The following is an excerpt from our free white paper, “Trust Accounts Made Simple”.
Before you get caught up in the alternative fee engagement movement and are about to completely redesign your firm billing practices, take a second to consider your trust account obligations.
Just because you’re not billing hourly doesn’t mean you can deposit your up-front flat fee straight into your operating account. A precedent in the D.C. Bar Court of Appeals in 2009 states:
In sum, a flat fee is an advance of unearned fees because it is money paid up-front for legal services that are yet to be performed.
– In Re Robert W. Mance III, 2009 D.C. App. LEXIS 473 (2009)
A flat fee is not a non-refundable fee. Nor can you artificially front-load all of your work. You have to legitimately earn the money.

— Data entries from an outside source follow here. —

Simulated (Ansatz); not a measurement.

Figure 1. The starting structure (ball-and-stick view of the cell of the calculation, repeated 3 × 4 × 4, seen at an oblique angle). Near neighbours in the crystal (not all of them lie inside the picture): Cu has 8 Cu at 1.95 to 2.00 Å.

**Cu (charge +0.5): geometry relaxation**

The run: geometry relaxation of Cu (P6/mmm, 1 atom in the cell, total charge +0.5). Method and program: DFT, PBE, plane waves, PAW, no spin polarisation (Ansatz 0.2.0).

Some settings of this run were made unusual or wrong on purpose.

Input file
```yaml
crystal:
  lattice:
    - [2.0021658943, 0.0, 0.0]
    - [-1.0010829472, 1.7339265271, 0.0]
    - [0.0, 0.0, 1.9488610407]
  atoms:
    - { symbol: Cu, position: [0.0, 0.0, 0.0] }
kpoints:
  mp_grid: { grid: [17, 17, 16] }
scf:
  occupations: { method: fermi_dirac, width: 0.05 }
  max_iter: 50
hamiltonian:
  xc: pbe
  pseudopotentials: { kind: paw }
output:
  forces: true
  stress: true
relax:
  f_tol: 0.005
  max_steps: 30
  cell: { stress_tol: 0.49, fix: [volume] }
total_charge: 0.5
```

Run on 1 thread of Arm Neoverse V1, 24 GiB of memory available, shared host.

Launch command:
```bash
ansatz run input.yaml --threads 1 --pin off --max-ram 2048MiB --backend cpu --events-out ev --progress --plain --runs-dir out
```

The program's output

Check with your jurisdiction. You may be required to put flat fee payments in your trust account. And if In re Mance isn’t affecting you yet, it may soon. More precedents supporting its conclusion continue to pop up around the country.
So how do you work with flat fees? If you put flat fee payments in your trust account, you can arrange to transfer funds to your operating account based on milestones established in your fee agreement. Events, such as arraignments, or the passage of time can reflect work performed and thus be used to structure fee agreements for non-billable, non-contingency matters.